3.1. Outcome measures: safety climate and safety behaviors

The primary outcome of the study was the worker-perceived rating of the general contractor’s safety climate, captured by a modified version of the scale by Zohar and Luria (2005). Secondary outcomes were worker reported measures of their subcontractor safety climate (Zohar and Luria, 2005), co-worker safety climate (perceived safety attitudes of coworkers) (Brondino et al., 2012), workers’ individual safety behaviors (Neal and Griffin, 2006), and safety behaviors of their fellow crew members (Kaskutas et al., 2010). The items from each measure were summated and standardized to a score from 0 to100, with higher scores indicating better safety.

3.2. Independent variables: contractor size

We defined each contractor by size based on their average number of employees. Subcontractor size was defined as small (0–50 workers), medium (51–200 workers), or large (more than 200 workers). General contractors were defined as large if they employed 500 or more workers, and small if they employed fewer than 500 workers.

3.3. Subcontractor safety program changes to meet general contractor requirements

We interviewed a representative from each of the current general contractors and reviewed their written safety programs in order to describe the safety practices required of all subcontractors employed on the current projects. We also interviewed and reviewed written safety documents of all of the subcontractors on the current general contractor project to learn about their safety policies and practices, and specifically if their program included the required general contractor safety policies for the project. We categorized subcontractor safety policies and programs that met the requirements of the OSHA, as well as those that exceeded OSHA requirements (OSHA, 2020e). The interview and safety program review were described in a companion publication (Dale et al., 2020). We then compared each subcontractor’s safety policies and programs to the general contractor’s requirements to identify changes required by each subcontractor to comply with the general contractor’s requirements for performing work on the project.

3.4. Data analysis

We reviewed all worker surveys collected at baseline (related to each worker’s past project) and those collected after being onsite more than 30 days (referred to as “current” project). From baseline surveys (n=1457), we excluded those with missing data on the past general contractor or subcontractor (n=327), those from past projects run by one of the six current general contractors (n=366), or duplicate surveys (n=1), leaving 763 surveys for analysis. From surveys on the current project, collected after being onsite more than 30 days (n= 1032), we excluded those missing the name of the general contractor or subcontractor (n=21), those who worked less than 30 days on the project (n=115), and repeated current project surveys by the same participants (n=107), leaving 789 surveys for analysis. To compare effects of safety program changes within subcontractors, we restricted the surveys to those representing workers employed by subcontractors represented in both the past and current projects (loss of 273 surveys) for a total of 80 subcontractors. We thus analyzed 1279 surveys (532 baseline surveys and 747 current surveys; 215 workers completed surveys for both past and current projects) that reflected workers’ reports on the safety climate of the same group of subcontractors when working under a past general contractor versus a current exemplary general contractor.
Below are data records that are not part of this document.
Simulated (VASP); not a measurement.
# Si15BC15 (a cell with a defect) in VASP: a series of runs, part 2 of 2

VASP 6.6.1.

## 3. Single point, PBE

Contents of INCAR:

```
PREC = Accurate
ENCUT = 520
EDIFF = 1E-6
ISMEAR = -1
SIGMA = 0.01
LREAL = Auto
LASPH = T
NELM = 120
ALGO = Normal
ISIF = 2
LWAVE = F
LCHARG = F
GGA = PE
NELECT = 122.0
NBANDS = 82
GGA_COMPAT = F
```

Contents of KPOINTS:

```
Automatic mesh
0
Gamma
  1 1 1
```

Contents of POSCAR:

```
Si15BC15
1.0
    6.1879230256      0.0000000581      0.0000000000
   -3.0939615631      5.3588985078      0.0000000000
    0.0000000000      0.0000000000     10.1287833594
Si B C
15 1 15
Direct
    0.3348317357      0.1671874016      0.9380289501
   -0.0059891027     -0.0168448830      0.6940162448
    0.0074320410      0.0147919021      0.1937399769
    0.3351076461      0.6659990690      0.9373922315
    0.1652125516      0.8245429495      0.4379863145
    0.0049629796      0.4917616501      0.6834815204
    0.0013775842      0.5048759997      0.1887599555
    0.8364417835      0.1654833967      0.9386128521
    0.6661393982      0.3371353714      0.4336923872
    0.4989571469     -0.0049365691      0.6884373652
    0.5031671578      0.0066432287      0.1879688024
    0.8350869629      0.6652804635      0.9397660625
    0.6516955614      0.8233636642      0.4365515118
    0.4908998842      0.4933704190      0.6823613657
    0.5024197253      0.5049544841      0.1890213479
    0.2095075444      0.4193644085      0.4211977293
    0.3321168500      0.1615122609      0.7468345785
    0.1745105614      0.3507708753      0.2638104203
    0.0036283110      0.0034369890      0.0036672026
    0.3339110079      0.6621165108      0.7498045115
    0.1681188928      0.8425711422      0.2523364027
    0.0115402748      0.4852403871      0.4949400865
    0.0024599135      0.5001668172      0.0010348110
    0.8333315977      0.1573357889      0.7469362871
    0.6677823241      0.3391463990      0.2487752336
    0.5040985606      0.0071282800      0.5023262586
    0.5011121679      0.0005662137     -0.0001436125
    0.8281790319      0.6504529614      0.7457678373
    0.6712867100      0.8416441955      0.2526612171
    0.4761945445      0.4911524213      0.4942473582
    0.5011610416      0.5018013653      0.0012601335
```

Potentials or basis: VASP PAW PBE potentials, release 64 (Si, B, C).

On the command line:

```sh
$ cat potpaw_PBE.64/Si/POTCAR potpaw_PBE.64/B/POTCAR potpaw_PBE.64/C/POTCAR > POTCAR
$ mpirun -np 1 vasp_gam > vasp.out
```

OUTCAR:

We examined the characteristics of the total group and by survey time point (“baseline” referring to a past general contractor and “current” collected after 30 days with a current exemplary contractor). We used hierarchical linear models (HLMs) to examine the relationship of general contractor safety climate scores between the past and the current project. This model used random intercepts to account for correlated responses of individual workers nested within subcontractor. Secondary analyses examined the same models for four other safety outcomes (subcontractor safety climate, co-worker safety attitudes, individual safety behaviors, and crew safety behaviors). We repeated these analyses among large, medium, and small sized subcontractors to examine the effects of safety flow-down on small and medium-sized contractors and to evaluate variation in safety climate by subcontractor size. These models included subcontractor size in addition to project status (past/current), as well as the interaction of subcontractor size and project to assess whether the relationship between safety climate and project status varied by subcontractor size. In a similar fashion, we examined the relationship of the size of the general contractor and safety climate between those general contractors of past projects to those of current projects. This model includes an interaction for general contractor size and general contractor project.

Finally, we evaluated the relationship between the current general contractor safety climate score to the changes made by subcontractors to meet the general contractor project safety requirements. We used an HLM comparing the general contractor safety climate score and the number of safety item changes made by each subcontractor. Similar to our previous analyses (Dale et al., 2020), we included random intercepts for subcontractor and individual worker in the model. We also described changes in specific safety items by the size of the subcontractors and the total number of safety requirements of each general contractor.

All analyses were conducted using R version 3.6.0, with packages “dplyr”, “sqldf”, “lme4”, “lmerTest” and “lsmeans” utilized for data management and analysis (Bates et al., 2015; Grothendieck, 2017; Kuznetsova et al., 2017; Lenth, 2016; R Core Team, 2019; Wickham et al., 2019).

4. Results

We collected 1279 surveys from workers employed by subcontractors on projects with 139 different general contractors on past projects and six general contractors on their current projects. 74% of workers completed their baseline survey within a month of working on their past project. These workers were employed by 80 different subcontractors, with 10 of the subcontractors working on more than one of the current general contractor projects (total of 91 subcontractor- general contractor combinations). The workers were predominately male, Caucasian, and employed in a variety of trades. The only statistically meaningful difference between the workers on past and current projects was in the distribution of trades (Chi-square test, P=0.02) (see Table 1).

Table 1.

Participant characteristics by time point

Overall Survey at baseline Survey after 30 days on project
Surveys, n 1279 532 747
Participants, n 1064 528 740
Subcontractors, n 80 80 80
General contractors, n 145 139 6
Male Gender, n (%) 1254 (98.3) 523 (98.5) 731 (98.1)
Age, mean ± SD 38.97 ± 10.65 38.31 ± 10.42 39.45 ± 10.80
Race, n (%)
 White 1109 (87.8) 468 (89.0) 641 (87.0)
 Black/African American 73 ( 5.8) 26 ( 4.9) 47 ( 6.4)
 Hispanic/Latino 62 ( 4.9) 24 ( 4.6) 38 ( 5.2)
 Asian/Asian American 3 ( 0.2) 1 ( 0.2) 2 ( 0.3)
 Other 16 ( 1.3) 7 ( 1.3) 9 ( 1.2)
Trade, n (%)
 Carpentry 219 (17.1) 104 (19.5) 115 (15.4)
 Drywall 73 ( 5.7) 31 ( 5.8) 42 ( 5.6)
 Electrical 206 (16.1) 66 (12.4) 140 (18.7)
 Iron 120 ( 9.4) 60 (11.3) 60 ( 8.0)
 Pipefitter 106 ( 8.3) 40 ( 7.5) 66 ( 8.8)
 Sheetmetal 89 ( 7.0) 34 ( 6.4) 55 ( 7.4)
 Other 466 (36.4) 197 (37.0) 269 (36.0)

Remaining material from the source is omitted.